Shakespeare was baptized on April 25, 1564 and since the normal lag between birth and baptism was several days, his birthday is conventionally regarded as April 23—also the date of his death 52 years later His father, John Shakespeare, was the son of a farmer who lived near Stratford. A member of the yeoman class, John became a tradesman and moved' to the town. He prospered and became one of the leading figures of Stratford's establishment, only to encounter serious financial difficulties, for unknown reasons. These began during Shakespeare's adolescence and were only resolved 20 years later, with the money Shakespeare earned in the theatre. However, the family was evidently never impoverished, for the family home was never sold, and John's status in the community was probably not seriously diminished. Shakespeare's mother, Mary Arden, was a member of the gentry the next higher social class. Her father, Robert Arden was an owner of inherited property that he both farmed himself and leased to other farmers The boundary between the gentry and yeoman classes was notably permeable in the 16th century, and John Shakespeare's rise in status through marriage was quite typical.

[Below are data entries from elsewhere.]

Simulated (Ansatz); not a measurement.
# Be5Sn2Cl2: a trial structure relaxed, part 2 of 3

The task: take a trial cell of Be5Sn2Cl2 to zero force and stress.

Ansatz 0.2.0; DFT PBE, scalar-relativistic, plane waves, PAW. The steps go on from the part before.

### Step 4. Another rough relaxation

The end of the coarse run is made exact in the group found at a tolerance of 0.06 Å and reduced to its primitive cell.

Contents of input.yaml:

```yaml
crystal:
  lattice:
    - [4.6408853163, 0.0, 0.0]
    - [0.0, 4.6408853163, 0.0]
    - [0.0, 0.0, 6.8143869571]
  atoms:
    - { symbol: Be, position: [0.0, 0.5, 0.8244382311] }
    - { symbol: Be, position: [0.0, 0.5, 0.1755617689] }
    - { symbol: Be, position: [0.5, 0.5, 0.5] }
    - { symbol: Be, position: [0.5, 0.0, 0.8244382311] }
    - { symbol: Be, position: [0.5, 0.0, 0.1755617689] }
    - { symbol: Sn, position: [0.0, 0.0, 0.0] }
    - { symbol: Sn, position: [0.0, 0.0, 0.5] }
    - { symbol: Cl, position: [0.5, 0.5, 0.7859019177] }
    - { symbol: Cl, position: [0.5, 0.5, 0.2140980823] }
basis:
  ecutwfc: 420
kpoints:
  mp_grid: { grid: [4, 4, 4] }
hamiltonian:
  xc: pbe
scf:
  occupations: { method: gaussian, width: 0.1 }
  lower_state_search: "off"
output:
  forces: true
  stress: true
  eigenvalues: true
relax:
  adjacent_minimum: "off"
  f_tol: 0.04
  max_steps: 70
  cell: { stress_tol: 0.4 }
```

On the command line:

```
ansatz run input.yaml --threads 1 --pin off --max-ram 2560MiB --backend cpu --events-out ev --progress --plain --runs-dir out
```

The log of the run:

No record of Shakespeare's education has survived, but he doubtless attended the excellent Stratford Grammar School, which was appropriate to his family's status and free of charge, since his father was an official of the town. Shakespeare studied mostly Latin literature, in Latin. Fragments of the standard textbook of the day, William Lily’s Latin Grammar, appear in the plays, most amusingly in the famous 'Latin scene' (4.1) of The Merry Wives of Windsor. Also, the Latin authors he studied, such as Ovid, Livy, and Virgil, are echoed, quoted, and occasionally mentioned in the plays.
Shakespeare probably left school at the normal age about 15, in 1579. It seems likely, particularly in view of his father's financial problems, that young William took a job of some sort at this point. A number of possibilities have been envisioned—based on various traditions and on references in the plays that imply familiarity with certain occupations—including assistant schoolmaster, law clerk, gardener, and, perhaps the most natural supposition, assistant to his father who was a glover and dealer in commodities. In any case, John Shakespeare's business activities left the playwright with specialized knowledge that he was later to put to good use—for instance, when the Clown in The Winter's Tale puzzles over the market price of wool in 4.3.32-34, or when a beard is described as 'round . . . like a glover's paring-knife' (Merry Wives, 1.4.18-19). Recollections of life in the countryside around Stratford are also frequently found in the plays especially in the Induction to the early Taming of the Shrew. The town life he knew in Stratford itself is not often appropriate to his dramas, but it too is convincingly portrayed in The Merry Wives of Windsor.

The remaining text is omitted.